The Financial Services Authority (FSA) has issued a public censure against Capita Financial Managers Limited (CFM) for its failings in relation to the CF Arch cru funds.
CFM is the authorised corporate director of the CF Arch cru funds, a role which the FSA said carries ‘important regulatory responsibilities for the protection and fair treatment of investors.’
However, in July 2006, CFM delegated the investment management of the funds to a third party – Arch Financial Products.
These funds were then invested indirectly in private finance and private equity assets.
Although CFM delegated the investment management to Arch, it still remained responsible for the regulatory obligations.
The FSA said: ‘CFM failed in aspects of its oversight of Arch. CFM did not have sufficient processes in place to monitor Arch, even though Arch had not acted as an investment manager before.
‘CFM did not adequately identify and mitigate the conflicts of interest between Arch and the funds that arose as a result of the CF Arch cru structure, which involved a complex network of onshore and offshore companies and private market investments.’
The watchdog said CFM also failed to monitor the liquidity risks of the funds. The funds were then suspended in March 2009 as a result of concerns that there was insufficient liquidity.
Furthermore, once the funds were suspended, it became clear that their investments were not in fact as valuable as CFM had understood them to be.

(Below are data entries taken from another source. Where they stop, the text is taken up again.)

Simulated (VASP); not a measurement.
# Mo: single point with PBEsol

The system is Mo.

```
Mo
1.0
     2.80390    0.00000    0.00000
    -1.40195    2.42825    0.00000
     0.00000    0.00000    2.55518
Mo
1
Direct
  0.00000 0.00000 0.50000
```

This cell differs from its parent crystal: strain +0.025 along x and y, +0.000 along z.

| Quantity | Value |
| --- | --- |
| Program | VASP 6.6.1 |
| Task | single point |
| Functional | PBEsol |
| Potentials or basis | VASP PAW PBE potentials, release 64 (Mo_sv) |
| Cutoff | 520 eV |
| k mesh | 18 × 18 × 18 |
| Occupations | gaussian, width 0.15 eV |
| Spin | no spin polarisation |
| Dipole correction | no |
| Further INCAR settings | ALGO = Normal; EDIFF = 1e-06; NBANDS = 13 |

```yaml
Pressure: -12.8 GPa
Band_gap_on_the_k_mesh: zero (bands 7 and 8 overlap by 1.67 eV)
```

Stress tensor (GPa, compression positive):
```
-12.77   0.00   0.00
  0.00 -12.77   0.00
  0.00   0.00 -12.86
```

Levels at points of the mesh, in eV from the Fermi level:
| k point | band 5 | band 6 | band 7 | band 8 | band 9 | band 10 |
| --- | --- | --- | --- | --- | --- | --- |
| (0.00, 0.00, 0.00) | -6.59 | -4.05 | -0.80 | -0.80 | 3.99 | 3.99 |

A £54 million payment scheme was voluntarily established in June 2011 by CFM, Bank of New York Mellon Trust and Depositary and HSBC Bank for investors.
CFM required the financial support of its ultimate parent, Capita Group plc, to make its £32 million contribution to that payment scheme.
However, CFM could not fund both such a substantial contribution to the payment scheme and a financial penalty. This was taken into account in the FSA’s decision not to impose a financial penalty on CFM.